Convex Commodity Merchants Limited & 2 others v Stanbic Bank Kenya Limited & another (Commercial Case E355 of 2023) [2025] KEHC 9491 (KLR) (Commercial and Tax) (3 July 2025) (Ruling)

Convex Commodity Merchants Limited & 2 others v Stanbic Bank Kenya Limited & another (Commercial Case E355 of 2023) [2025] KEHC 9491 (KLR) (Commercial and Tax) (3 July 2025) (Ruling)

1.The applicants moved this Court for injunctive orders vide an application dated 9/8/2023. The same was brought under Order 40 Rules 1, 2, 3, 4 and 8, Order 50 Rule 1 of the Civil Procedure Rules 2010, sections 1A, 1B & 3A of the Civil Procedure Act, Article 40 of the Constitution and Rule 2 (2) of the High Court (Practice & Procedure) Rules of the Judicature Act.

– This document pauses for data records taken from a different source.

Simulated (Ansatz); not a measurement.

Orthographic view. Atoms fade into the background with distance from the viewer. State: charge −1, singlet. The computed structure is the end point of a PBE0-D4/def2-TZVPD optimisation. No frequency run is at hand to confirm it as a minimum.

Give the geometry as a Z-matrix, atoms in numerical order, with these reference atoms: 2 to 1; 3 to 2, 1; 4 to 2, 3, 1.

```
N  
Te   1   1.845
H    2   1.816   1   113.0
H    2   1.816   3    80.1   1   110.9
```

2.The applicants sought the following orders: -e.That pending the hearing and determination of this Suit, a temporary order of injunction do issue restraining the respondents whether by themselves, their agents, employees, assigns, servants or representatives, from howsoever attaching, advertising for sale or offering for sale by public auction or private treaty, appointing receivers or administrators and/or in any other manner whatsoever, interfering with or otherwise dealing with the plaintiffs’ property described as the Edible Oil processing plant together with machinery erected on properties described as LR No. 18474225 and LR No. 18474/229 or any other assets registered in favour of the plaintiffs.f.That an order do issue compelling the 1st respondent to honour the findings of its appointed consultants PricewaterhouseCoopers (PWC) - Financial and Operational Review report dated 1st December 2022 and to provide additional financing for the completion of the refinery as recommended in this report.g.That in the alternative and without prejudice to the foregoing, an order do issue compelling the 1st respondent to allow the plaintiff a period of twelve months within which to secure alternative financing for the completion of the Edible Oils Refinery on the suit property.h.That this Honourable Court be pleased to issue any other order that it may deem fit for the ends of justice to be met.i.That costs of this application be provided for.”
3.The application was based on the grounds set out on the face of the Motion and the supporting affidavit of the 3rd applicant. These were that; being in the business of commodities trading with edible oil accounting for 30% of its trading business, the 1st applicant resolved to set up an edible oils refinery locally and it therefore engaged the 1st respondent towards granting finances for completion of the plant/refinery which it received vide an offer letter dated 9/12/2020.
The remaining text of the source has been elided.